Github Repo: https://github.com/marissaposner/Comet
Train a ML model on-chain to proof that the model you claim to have used to train some data is the actual model you used.
Due to the fact that Cairo 1.0 does not support loops, we have to train the model in one iteration (for a potential solution to this problem, see TO DO section number 1)
This restricts us in the type of models we can work with, so we choose a linear regression for our PoC
After we wrote our training logic in Cairo 1.0, we wanted to use the Cairo Playground to compile our training script. However, the Cairo Playground only supports Cairo 0 which Orion does not support (Orion supports Cairo 1.0)
Since we could not use the playground, we wrote a local Cairo file for training. This file could then be passed to a Prover (we were considering the Lambda prover since it can be executed locally to generate proof for a given Cairo script). Additionally, the Lambda prover can also verify the proofs, thus allowing us to verify that our model training has been performed correctly.
In the future, the idea would be to include the train logic into a smart contract, to make training composable with other pieces of the Starknet ecosystem. We have deployed sample smart contracts to Starknet using Scarb, which would be expanded to include additional functions (train, verify).
To Do within Scope:
How to do iterative training with Cairo
In order to make training possible for more advanced models using iterative steps you’d have to do the following.
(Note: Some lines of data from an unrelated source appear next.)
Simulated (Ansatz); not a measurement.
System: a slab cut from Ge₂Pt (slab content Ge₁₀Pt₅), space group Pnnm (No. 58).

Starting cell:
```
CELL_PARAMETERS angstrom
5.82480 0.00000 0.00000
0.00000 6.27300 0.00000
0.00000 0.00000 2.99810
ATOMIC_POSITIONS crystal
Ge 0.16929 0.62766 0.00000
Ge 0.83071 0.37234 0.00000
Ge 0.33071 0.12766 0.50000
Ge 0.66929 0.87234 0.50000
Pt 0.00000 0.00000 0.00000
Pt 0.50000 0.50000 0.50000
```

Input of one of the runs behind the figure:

- Write the training logic in Cairo 1
- Write a wrapper for the model in Rust
- For each iteration, store the weights and biases of the model in a database
- Call the weights and biases via the Rust code to feed it into the Cairo script until training is finished
Limitations with this: How do you proof that you have not tempered with the weights and biases that you stored in the database using rust?
To Do for Starknet Team:
Support Cairo 1.0 in the Cairo Playground
To Do for Giza Team
Support Orion Dependencies in the Cairo 1.0 Playground once it is ready
Future work outside the scope:
The really cool problem we want to solve long-term is to not only prove that you have used a certain model for training, but that you can proof that you used a specific dataset for training a specific model. For this you need “contextual proofs”, since the two proofs (you proof you used the data and you proof that you used the specified model) need to be dependent of each other.
There have been cases where models generate legal documents claiming to have been trained for this purpose. However, the legal documents the model provided were wrong, since they haven’t actually been trained on the data the providers claimed to have used.